Halfway through his first legislative session Ybarra plans to run for re-election

 

State Representative Alex Ybarra, R-Quincy, who was appointed to the House in January. -- Photo by Emma Epperly, WNPA Olympia News Bureau

Rep. Alex Ybarra describes his time so far in the Washington State Legislature as a whirlwind.

Ybarra was appointed to the Washington House of Representatives in January to fill the vacancy in District 13 left by the resignation of former Rep. Matt Manweller. Just a few hours after his appointment, Ybarra was on the house floor in Olympia experiencing his first day as a legislator.

District 13 includes Lincoln County and most of Grant County, including Coulee City.

Without much notice, Ybarra stayed with a friend near Olympia for the first few weeks of the session, working out of his still-empty office, attending his first committee meetings and adjusting to his new role as a representative.

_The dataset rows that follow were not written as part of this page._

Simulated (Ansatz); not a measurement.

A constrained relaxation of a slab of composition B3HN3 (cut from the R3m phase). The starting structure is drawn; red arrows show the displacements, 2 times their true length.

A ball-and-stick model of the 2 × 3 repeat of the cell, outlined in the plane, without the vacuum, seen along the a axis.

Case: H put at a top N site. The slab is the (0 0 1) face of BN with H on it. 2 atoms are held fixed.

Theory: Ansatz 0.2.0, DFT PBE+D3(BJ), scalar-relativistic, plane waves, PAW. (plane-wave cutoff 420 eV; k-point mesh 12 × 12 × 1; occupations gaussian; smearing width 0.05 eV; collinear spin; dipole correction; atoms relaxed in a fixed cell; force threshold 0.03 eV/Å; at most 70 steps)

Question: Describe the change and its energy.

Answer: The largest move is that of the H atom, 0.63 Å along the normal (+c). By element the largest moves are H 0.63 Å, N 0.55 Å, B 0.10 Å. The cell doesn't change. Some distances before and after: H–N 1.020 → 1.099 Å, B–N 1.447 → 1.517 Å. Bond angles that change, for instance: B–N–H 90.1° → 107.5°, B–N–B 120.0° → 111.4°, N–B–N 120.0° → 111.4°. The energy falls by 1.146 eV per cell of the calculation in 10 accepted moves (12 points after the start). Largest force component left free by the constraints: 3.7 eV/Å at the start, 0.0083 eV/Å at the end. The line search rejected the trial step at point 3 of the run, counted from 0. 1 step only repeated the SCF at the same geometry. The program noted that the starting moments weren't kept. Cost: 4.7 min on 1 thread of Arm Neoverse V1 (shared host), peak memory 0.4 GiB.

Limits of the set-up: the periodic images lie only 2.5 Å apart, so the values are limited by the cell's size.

"I feel better because the first couple weeks was just a whirlwind and I was just trying to keep my feet on the ground, trying to figure out what the process was," said Ybarra.

With the first half of the session behind him, Ybarra has started to figure out how things work at the Legislature.

"I know where everything's at. I know how the process kind of works, generally, and so what I can do now is really concentrate on those bills and concentrate on making a change, for the better, for all of us in District 13," Ybarra said.

The first bill with Ybarra as the prime sponsor passed unanimously through the House, on March 6. HB 1621 reduces requirements for applicants to teacher preparation programs.

Ybarra got two firsts in one, making one of his first floor speeches in support of the bill. "It doesn't get much better than that," said Ybarra, of passing his first bill unanimously.

"Obviously, my bill that passed was pretty important for all of the towns in central Washington because lots of us don't have enough teachers," said Ybarra. "And so what we are doing is getting folks that have degrees and putting them in the classroom because there isn't anybody else."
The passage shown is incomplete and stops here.